We have written transformations that calculate various facts about orders.  For example, one of the transforms emits order item data where we have calculated the overall discount for the item, and have "filled in" some of the optional fields with defaults, and have categorised the order item on the basis of some aspect of the order (e.g. "this is an e-commerce order, this is retail order").  These transforms are typically per client (e.g. `WHERE client_id = 123`) although in some cases we transform over multiple clients (e.g. `WHERE client_id = ANY (SELECT client_id FROM clients WHERE ...)`).

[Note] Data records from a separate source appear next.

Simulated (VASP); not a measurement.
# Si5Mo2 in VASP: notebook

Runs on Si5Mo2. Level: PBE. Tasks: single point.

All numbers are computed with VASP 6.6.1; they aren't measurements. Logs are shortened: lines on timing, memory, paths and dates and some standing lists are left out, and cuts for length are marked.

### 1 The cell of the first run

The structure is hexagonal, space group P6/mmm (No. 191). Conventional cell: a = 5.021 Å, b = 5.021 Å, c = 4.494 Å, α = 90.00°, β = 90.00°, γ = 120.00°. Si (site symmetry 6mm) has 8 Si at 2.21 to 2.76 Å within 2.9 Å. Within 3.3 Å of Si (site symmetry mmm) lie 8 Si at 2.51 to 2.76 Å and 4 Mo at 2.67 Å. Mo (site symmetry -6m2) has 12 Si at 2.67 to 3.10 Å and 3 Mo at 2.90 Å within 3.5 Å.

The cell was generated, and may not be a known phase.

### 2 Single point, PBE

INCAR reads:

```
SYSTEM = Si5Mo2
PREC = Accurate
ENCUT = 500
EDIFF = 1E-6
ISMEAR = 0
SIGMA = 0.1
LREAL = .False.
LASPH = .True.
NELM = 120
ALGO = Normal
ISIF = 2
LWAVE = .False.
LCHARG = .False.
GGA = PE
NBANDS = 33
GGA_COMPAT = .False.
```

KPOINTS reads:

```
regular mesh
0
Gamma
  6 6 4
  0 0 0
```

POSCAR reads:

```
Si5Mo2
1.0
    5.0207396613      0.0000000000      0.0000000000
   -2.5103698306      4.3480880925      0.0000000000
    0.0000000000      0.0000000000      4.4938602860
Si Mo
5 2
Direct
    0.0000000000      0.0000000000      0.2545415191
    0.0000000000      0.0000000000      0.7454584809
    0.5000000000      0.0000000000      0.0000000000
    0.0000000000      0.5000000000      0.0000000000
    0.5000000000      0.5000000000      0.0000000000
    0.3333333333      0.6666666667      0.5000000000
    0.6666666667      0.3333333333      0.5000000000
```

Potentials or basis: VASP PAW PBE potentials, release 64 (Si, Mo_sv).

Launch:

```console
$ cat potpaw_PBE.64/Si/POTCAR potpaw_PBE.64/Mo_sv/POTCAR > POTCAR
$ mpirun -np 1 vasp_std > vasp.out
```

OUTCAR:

The issue is that for some clients, or combination of clients, the planner is choosing a path that takes substantially longer to evaluate than the plan it typically chooses for other clients.  The number of tables being joined is in the region of 15.  There is an extended statistic object in place to help the one aggregation that occurs (defined on the basis of the `GROUP BY` columns) to try and get a better estimate of the likely number of rows emitted.  However, what I am often seeing in the explain plan is that the estimated rows is small and the actuals are significantly larger e.g.

  Merge Join  (cost=1.14..253250.32 rows=1099 width=69) (actual time=1268.587..2400.353 rows=4282355 loops=1)

I am assuming this underestimation is the source of the planner choosing the "wrong" path; in production, we have had to resort to setting the join and from collapse limits to 1 to force a naive plan to be generated.  This is giving us execution times in the 10/20 second range vs. >45m in some cases.

(a) Do you have any suggestions on a general approach to tackling the problem? For example, one option might be to pre-compute some of the subqueries that are occurring in the transforms, write the results into their own tables, and substitute those tables in place of the subqueries in the main transform. Is this something people typically do in this situation?

(b) Do I need to provide a schema and explain plans to get any concrete advice on how to proceed?

Any advice/suggestions would be much appreciated.

Thanks,
-Joe